Lesson: Type-keyed dispatch beats per-listener filtering.
Optimization 5: Batch high-frequency events¶
Before¶
Each event triggers a full dispatch. Subscribers can't keep up.
After¶
final List<Reading> buffer = Collections.synchronizedList(new ArrayList<>(1024));
sensor.onReading(value -> {
buffer.add(new Reading(value));
});
scheduledExecutor.scheduleAtFixedRate(() -> {
List<Reading> batch;
synchronized (buffer) { batch = new ArrayList<>(buffer); buffer.clear(); }
if (!batch.isEmpty()) bus.publish(new ReadingBatch(batch));
}, 0, 100, TimeUnit.MILLISECONDS);
Subscribers handle 10/s of ReadingBatch instead of 10K/s of Reading.
Measurement. Subscriber CPU drops dramatically; dispatch overhead amortized over batches.
Lesson: For high-frequency events with no need for per-event reaction, batch.
Optimization 6: Debounce or throttle¶
Before¶
User types "hello world" (11 chars) → 11 search queries fired. Backend swamped.
After (debounce)¶
import { fromEvent, debounceTime, map } from 'rxjs';
fromEvent(input, 'input').pipe(
debounceTime(300),
map(e => e.target.value)
).subscribe(text => bus.publish(new SearchQuery(text)));
After 300ms of no input, publishes. 11 keystrokes → 1 publish.
Measurement. Backend load drops 90%+ for typing.
Lesson: For user-input events, debounce. For high-frequency event streams that only need samples, throttle.

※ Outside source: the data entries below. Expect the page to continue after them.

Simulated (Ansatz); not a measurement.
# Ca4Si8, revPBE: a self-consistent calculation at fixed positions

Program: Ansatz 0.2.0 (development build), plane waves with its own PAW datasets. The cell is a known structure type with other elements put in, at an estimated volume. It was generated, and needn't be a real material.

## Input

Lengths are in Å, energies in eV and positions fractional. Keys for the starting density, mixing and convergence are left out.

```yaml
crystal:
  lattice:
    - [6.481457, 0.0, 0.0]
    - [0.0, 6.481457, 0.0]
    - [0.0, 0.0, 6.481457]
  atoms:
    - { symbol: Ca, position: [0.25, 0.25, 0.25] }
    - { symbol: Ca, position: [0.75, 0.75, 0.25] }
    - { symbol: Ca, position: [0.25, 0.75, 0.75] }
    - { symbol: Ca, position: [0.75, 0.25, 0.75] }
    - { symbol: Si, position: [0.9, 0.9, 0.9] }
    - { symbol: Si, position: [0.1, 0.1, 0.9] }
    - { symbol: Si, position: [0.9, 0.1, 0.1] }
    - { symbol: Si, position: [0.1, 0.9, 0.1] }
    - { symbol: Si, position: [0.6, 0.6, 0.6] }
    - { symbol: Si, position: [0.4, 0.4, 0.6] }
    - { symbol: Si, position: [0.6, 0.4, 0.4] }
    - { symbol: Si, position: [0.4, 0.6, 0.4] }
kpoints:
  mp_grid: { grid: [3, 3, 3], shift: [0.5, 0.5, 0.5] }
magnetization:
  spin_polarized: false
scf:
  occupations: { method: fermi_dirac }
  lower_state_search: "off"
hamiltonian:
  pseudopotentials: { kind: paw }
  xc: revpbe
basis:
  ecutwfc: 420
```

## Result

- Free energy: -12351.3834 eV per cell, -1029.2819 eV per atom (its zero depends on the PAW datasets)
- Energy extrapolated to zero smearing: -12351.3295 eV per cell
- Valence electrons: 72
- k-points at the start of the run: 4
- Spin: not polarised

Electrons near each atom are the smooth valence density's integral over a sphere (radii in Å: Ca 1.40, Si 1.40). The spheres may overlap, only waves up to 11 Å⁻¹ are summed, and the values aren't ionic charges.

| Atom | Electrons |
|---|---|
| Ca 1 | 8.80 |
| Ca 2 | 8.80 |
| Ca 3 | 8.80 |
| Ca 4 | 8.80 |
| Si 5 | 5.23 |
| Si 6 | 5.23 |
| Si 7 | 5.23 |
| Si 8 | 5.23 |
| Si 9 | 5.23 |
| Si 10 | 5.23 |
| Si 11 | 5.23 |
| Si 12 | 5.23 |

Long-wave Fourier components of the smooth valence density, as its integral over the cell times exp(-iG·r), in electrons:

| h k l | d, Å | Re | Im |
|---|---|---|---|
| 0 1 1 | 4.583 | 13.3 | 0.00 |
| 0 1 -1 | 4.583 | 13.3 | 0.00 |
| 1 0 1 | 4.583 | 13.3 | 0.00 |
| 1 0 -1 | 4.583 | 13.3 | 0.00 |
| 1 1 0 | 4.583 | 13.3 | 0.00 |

Optimization 7: Replace synchronous bus with Disruptor¶
Before¶
public final class SimpleBus {
private final List<Listener> listeners = new CopyOnWriteArrayList<>();
public void publish(Event e) {
for (Listener l : listeners) l.on(e);
}
}
CPU profile shows publish itself is the bottleneck under high load.
After (Disruptor)¶
import com.lmax.disruptor.*;
public final class DisruptorBus {
private final Disruptor<EventHolder> disruptor;
private final RingBuffer<EventHolder> ringBuffer;
public DisruptorBus(int bufferSize) {
disruptor = new Disruptor<>(EventHolder::new, bufferSize, Executors.defaultThreadFactory());
// Multiple handlers in parallel.
disruptor.handleEventsWith(this::handleA, this::handleB);
disruptor.start();
this.ringBuffer = disruptor.getRingBuffer();
}
public void publish(Event e) {
long seq = ringBuffer.next();
try {
ringBuffer.get(seq).event = e;
} finally {
ringBuffer.publish(seq);
}
}
private void handleA(EventHolder h, long seq, boolean endOfBatch) { /* ... */ }
private void handleB(EventHolder h, long seq, boolean endOfBatch) { /* ... */ }
static class EventHolder { Event event; }
}
Measurement. Throughput jumps from ~1M ops/sec (synchronized bus) to 10M+ ops/sec. Latency more predictable (no GC churn).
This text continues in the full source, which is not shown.